Alongside an illustrious career as a designer, Stefan Sagmeister has built a reputation for taking on broad-ranging subjects and themes and offering an unusual, and sometimes unfashionable, take on them. This has included investigations into happiness and beauty – both of which resulted in exhibitions and books (the latter in collaboration with Jessica Walsh).
His latest project, Now Is Better, is published this week in book form by Phaidon, having already exhibited in venues around the world. It was sparked by a conversation Sagmeister had with a lawyer at a dinner at the American Academy in Rome, when Sagmeister was designer in residence, where he was offered a pessimistic take on democracy and the rise of extreme right-wing governments.

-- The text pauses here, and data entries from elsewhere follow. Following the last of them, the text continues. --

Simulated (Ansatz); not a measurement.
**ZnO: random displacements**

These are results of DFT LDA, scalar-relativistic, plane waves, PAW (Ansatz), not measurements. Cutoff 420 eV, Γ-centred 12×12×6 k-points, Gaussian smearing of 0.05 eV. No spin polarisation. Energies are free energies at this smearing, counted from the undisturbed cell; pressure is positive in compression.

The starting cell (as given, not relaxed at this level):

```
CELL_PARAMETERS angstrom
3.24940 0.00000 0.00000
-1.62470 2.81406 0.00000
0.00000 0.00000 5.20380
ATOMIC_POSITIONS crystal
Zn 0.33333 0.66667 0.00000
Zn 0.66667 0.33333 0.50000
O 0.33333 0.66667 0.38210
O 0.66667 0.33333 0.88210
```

Sagmeister looked into whether the lawyer’s views were right and discovered that “my dinner companion could not have been more wrong. This highly intelligent lawyer did not understand the reality of the world he lives in. As a communication designer, this opened a promising line of thinking.”
He went on to gather a series of statistics which demonstrate how the march of human progress has created a better world today than that of previous decades or centuries. In simple terms, the data demonstrates the value of long-term thinking and research, and why it is dangerous to get sucked into short-term dramas (take note, people of Twitter/X).
Data is to some extent always slippery, and open to different interpretations depending on context. Sagmeister states that the stats featured in Now Is Better come from “scientific sources I trust” though admits that he is coming to this project with an “optimistic” outlook, which in itself gives the book a certain bias. He is likely right about the media though his assertion that “if things are better now than they were in the past … assuming things will continue to get better in the future constitutes common sense” nonetheless seems something of a leap.
This ambiguity continues in the ‘visualisations’ accompanying the data, which Sagmeister has created by repurposing 19th century oil paintings – some created by members of his own family – and inserting graphic shapes or using embroidery to represent the different statistics and how they’ve changed over time. He has also created a clothing line featuring imagery based on the data.
The results are visually striking though hard to interpret, presumably deliberately. They appear more like artworks than infographics, an observation that Sagmeister anticipates as halfway through the book he shifts topics and begins sharing his thoughts and experiences on the differences between art and design. This is perhaps the most personal part of the book, and clearly is something that Sagmiester has thought about (and been asked about) for most of his career. He dives into the topic from a number of interesting angles, addressing attitudes towards commerce and the role of ‘function’ in different settings.
Sagmeister identifies as a designer, though his work has long criss-crossed the lexicons of art and design, and as such he undoubtedly occupies a rarified cultural position. References to the art and cultural elite are made throughout the book, and Sagmeister speaks of his sabbaticals, when he closes his studio for a year every seven years, and the influence of these on his output.
His position in the art/design establishment is further reinforced here by the inclusion of texts by publishing mainstays Steven Heller and Hans Ulrich Obrist, with both their contributions proving light and unchallenging. This can start to feel slightly cosy, prompting questions about who gets to write books like this, and what further inequalities need to be broached for life to continue to get better for all. I can’t help but wonder that if a more probing or spiky line of questioning were included, it might have brought something unexpected and interesting to the conversation.
But Sagmeister’s overall style of writing is engaging and unpretentious and he does occasionally critique himself, perhaps a little by accident. In conversation with Obrist he reminisces about meeting the artist Louise Bourgeois, which he describes as a “seminal experience”, in part because of her direct and slightly savage-sounding approach to reviewing others’ work.
By contrast, he describes the online feedback he gives to designers on Instagram as “shallower than an in-person review” because “you can’t be that harsh on Instagram”. And his ‘now is better’ approach comes up against a harder challenge when he turns to the subject of climate change, where his optimism becomes more measured.
Despite its supposed foundation in ‘facts’, Now Is Better raises more questions than it answers, which is in keeping with Sagmeister’s previous investigations, and ultimately no bad thing in a design/art book. And as an exercise in trying to galvanise people to look beyond the gloom and be encouraged into optimistic action, it offers food for thought. “The world is terrible. The world is fantastic,” Sagmeister acknowledges at one point. “Both statements are true.”